I want to scrape the number of product sold using Rvest from a marketplace webpage.
I used this code, but it returned no value.
library(rvest)
doc <- read_html("https://www.tokopedia.com/berasprimasari/beras-bunga-25kg")
sold <- html_nodes(doc, ".rvm-product-info--item_value.mt-5.item-sold-count") %>%
html_text()
sold
------------
RESULT:
[1] " "
EXPECTED:
[1] " 378 "
How can I adjust my code to extract that number?
Many thanks in advance!
It is retrieved dynamically from a product stats endpoint you can find in network tab. You could string split or simply regex out part giving number sold. You need to pass the product id which you can grab from a request to the original url.
library(stringr)
library(magrittr)
library(httr)
get_product_id <- function(url){
headers = c('User-Agent' = 'Mozilla/5.0')
s <- read_html(httr::GET(url, httr::add_headers(.headers=headers)))%>%html_text()

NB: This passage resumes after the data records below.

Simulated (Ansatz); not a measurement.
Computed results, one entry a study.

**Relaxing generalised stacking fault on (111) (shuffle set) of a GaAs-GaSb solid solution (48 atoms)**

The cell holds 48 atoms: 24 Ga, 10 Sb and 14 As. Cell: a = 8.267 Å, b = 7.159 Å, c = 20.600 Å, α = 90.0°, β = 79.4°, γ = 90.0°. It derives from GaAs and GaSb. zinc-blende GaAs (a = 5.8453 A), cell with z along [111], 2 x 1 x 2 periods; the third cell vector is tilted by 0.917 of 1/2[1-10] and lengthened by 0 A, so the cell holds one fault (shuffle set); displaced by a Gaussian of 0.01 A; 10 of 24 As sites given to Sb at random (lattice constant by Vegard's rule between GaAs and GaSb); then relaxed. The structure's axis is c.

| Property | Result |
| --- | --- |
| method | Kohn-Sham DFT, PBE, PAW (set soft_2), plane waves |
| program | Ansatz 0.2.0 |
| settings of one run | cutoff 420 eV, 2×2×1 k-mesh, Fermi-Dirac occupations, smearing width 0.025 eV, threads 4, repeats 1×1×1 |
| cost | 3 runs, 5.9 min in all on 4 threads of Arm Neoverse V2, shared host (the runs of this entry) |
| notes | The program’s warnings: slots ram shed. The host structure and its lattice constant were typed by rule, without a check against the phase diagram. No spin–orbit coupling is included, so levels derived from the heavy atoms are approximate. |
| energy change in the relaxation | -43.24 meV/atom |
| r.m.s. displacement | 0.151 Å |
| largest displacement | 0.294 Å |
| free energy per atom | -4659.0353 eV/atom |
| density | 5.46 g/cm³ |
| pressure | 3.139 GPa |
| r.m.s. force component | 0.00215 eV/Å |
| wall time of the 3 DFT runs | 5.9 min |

id <- str_match_all(s,'product_id\\s+=\\s+(\\d+);')[[1]][,2]
return(id)
}
url = 'https://www.tokopedia.com/berasprimasari/beras-bunga-25kg'
p <- read_html(paste0('https://js.tokopedia.com/productstats/check?pid=',get_product_id(url),'&callback=show_product_stats&_='))%>%
html_text()
number_sold <- str_match_all(p,'item_sold\":(\\d+)')[[1]][,2]